Best practises for collecting metrics and statistics #1542

thomaseizinger · 2022-03-02T03:27:06Z

thomaseizinger
Mar 2, 2022

This discussion is meant to serve as a place where we can collect ideas around how to best collect metrics. I'll create a separate thread for each problem to not clutter things too much. I believe the current state of affairs is worth improving.

I think it will beneficial in overall maintenance if we can push as much as possible into prometheus instead of requiring another daemon to collect those metrics.

For example, avoiding database queries for metrics
- allows us to reduce the code in our application that we need to maintain
- improves the performance of the application
Avoiding a dedicated program for collecting metrics gives us more flexibility in what we want to monitor. If aggregation of values (such as closed position size) happens in a dedicated program, then changing our dashboard may requires changing and re-deployment of an application. If we on the contrary define metrics in the actual binary, we have more flexibility in which queries we write and can change those without changing the code.

thomaseizinger · 2022-03-02T03:32:38Z

thomaseizinger
Mar 2, 2022
Author

Time series vs. accumulated metrics

Problem definition

Metrics as per definition of prometheus are time-series data, meaning that they record the value of something at specific points in time and persist that value. An easy to understand example is the temperature measured by a sensor. This value changes over time (can go up and down, thus best modeled by a gauge) and most importantly, historical values don't affect future values.

Looking at our current dashboard, most of what we are interested in doesn't naturally fit this definition. For example, the total open position size is an accumulated value that changes with every CFD. Technically it fits the definition of a gauge. However, metrics are reset to 0 on startup.

Possible solutions

Query the database

We can either query the database from within the maker binary or if we decide to go for something like postgres, we can externally query the DB. This allows us to define an accumulated metric that can be set to the original value on startup.

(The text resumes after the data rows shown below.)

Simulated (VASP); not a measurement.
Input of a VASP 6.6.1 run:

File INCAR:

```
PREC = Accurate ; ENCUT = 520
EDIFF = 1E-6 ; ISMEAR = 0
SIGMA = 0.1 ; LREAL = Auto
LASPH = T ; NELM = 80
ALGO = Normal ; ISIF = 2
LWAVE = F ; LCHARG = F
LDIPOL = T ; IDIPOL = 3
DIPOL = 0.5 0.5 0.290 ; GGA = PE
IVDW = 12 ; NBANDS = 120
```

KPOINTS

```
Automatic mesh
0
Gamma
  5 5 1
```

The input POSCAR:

Use prometheus queries to accumulate data

At least for counters, we can use the increase() function to accumulate the value of a counter even across restarts. This takes care of resets to 0 by measuring, how much the counter value increased and also allows you to compute a total. See more here: siimon/prom-client#364

Unfortunately, this does not work for gauges as per the documentation.

Initialize the gauge on startup with the correct value from the DB

This should work but feels hacky. Metrics are by design in-memory in prometheus so there should be a way of handling these resets in a general way.

Use two counters (total position size and closed position size)

These two counters could use increase() do deal with resets and the total open position size would the simply be the difference between the two.

2 replies

thomaseizinger Mar 2, 2022
Author

This comment is interesting:

That also seems like it would require setting your Prometheus retention period to "forever".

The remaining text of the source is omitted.